In 2009, we avoided it because of its remoteness and the difficulty of getting there on unpaved roads. This time, we reversed course and decided to visit Chaco Culture National Historic Park (a mouthful, but it used to be called Chaco Canyon National Monument). This is the mother lode of all ancient Puebloan ruins, having begun building early in the 9th century and thought to have served as a major crossroads to travel and trade with peoples as far away as Mesoamerica. It is one of the cultural and archaeological treasures of the National Park Service, yet no plans, let alone funds, have been drawn up to improve access or facilities. Is this a good thing or bad? Making it easier for more tourists to come—and come they will if given the chance—would certainly have a major impact. With only a small campground for overnight stays, the vast majority of travelers can only make this a day visit. Still, visitors come from all over the world.

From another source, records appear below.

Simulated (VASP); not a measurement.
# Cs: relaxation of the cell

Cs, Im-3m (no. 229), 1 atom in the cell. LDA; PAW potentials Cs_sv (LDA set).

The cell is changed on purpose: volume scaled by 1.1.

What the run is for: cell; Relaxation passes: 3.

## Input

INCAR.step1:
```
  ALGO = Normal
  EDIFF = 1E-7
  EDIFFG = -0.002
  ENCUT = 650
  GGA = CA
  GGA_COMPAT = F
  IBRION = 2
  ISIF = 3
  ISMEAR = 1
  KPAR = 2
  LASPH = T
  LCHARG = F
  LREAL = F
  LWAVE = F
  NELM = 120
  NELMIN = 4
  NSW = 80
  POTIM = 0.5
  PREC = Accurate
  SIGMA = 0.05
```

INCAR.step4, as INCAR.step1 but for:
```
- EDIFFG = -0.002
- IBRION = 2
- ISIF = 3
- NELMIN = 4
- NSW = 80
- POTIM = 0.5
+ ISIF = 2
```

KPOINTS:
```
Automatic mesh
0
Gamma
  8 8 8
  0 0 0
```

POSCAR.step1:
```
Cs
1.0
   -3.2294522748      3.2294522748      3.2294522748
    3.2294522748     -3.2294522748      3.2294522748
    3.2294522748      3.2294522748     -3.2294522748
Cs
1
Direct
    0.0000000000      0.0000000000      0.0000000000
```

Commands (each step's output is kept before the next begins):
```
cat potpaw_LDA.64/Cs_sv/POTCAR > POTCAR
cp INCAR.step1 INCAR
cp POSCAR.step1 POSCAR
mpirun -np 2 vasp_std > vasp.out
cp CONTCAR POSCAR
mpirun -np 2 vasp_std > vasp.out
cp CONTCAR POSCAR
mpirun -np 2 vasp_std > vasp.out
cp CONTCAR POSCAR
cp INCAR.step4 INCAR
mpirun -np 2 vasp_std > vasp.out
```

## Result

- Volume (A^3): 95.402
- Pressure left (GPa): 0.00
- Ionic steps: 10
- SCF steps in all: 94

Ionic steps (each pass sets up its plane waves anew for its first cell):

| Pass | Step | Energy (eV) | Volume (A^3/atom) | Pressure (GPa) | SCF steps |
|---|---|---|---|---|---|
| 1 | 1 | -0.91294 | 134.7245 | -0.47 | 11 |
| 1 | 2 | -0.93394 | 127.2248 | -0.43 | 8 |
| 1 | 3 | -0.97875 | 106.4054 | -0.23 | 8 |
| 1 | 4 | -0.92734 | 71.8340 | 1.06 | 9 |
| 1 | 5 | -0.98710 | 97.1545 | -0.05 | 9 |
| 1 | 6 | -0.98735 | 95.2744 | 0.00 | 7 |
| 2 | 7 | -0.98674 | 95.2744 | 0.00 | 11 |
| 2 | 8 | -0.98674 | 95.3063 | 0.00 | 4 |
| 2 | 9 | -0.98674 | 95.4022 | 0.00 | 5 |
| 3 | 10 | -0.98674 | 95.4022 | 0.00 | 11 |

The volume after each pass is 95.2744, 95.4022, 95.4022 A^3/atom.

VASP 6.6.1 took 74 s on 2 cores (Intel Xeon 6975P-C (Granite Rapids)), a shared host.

During my Southwest trip-planning, I made sure to secure a campsite in advance.
The most-photographed alignment in Chaco
Chaco boasts the largest preserved series of ancient Puebloan complexes. The architectural achievements alone are enough to marvel at. The scale and detail of the masonry are impressive. Five distinct styles can be seen that evolved over centuries, all using stone tools, eventually developing into a matrix of large sandstone blocks chinked with smaller stones set in mortar. To support the multi-levels above, the walls of some structures were built a yard thick at the base, then tapering as they went upward. Chaco shows signs that it had connections with civilizations as far south as Mesoamerica in some architectural influences, which means there must have been considerable travel and sharing of ideas over vast distances.
Several masonry styles are employed here
Pueblo Bonito, the most famous of the complexes, is estimated to have had around 600 rooms and 40 kivas, but archaeologists think that only a very few people lived there relative to its size, implying a residence for elites. Of course, this is all speculation because there was no written record left behind. There are other structures throughout the Chaco valley that seemed to have been inhabited by many more people. There is also evidence that Chaco engaged in trade with peoples to the south and in Mesoamerica. All this illustrates how much we don’t know about ancient America, the likely rich heritage and far-flung civilizations that left behind no records, all gone by the time Columbus arrived in the Americas. The Hopi, Zuni, Navajo and other tribes all claim ancestry to the Chacoans.
One of over a hundred rooms in Pueblo Bonito
Damage to Chaco’s architecture, as throughout the Southwest, is extensive. Nature will takes its course since sandstone and mortar are not resistant to water and wind damage. We saw quite a few leaning structures or walls that tilted one way or the other. Behind Pueblo Bonito, a large sandstone block collapsed within the last 70 years that destroyed a back portion of the complex. It was called Threatening Wall for the longest time, and it lived up to its name. Humans, including early archaeologists, have also contributed to damage by removing or otherwise damaging some of the material, not to mention plundering ancient artifacts. One great 400-foot D-shaped wall behind Pueblo Bonito is supported by buttresses and modern cements used in places to prevent erosion, but there is internal debate within the Park Service as to how much it should intervene when modern-day Puebloans and Navajos urge that the structures be allowed to disintegrate on their own and “returned to the earth.”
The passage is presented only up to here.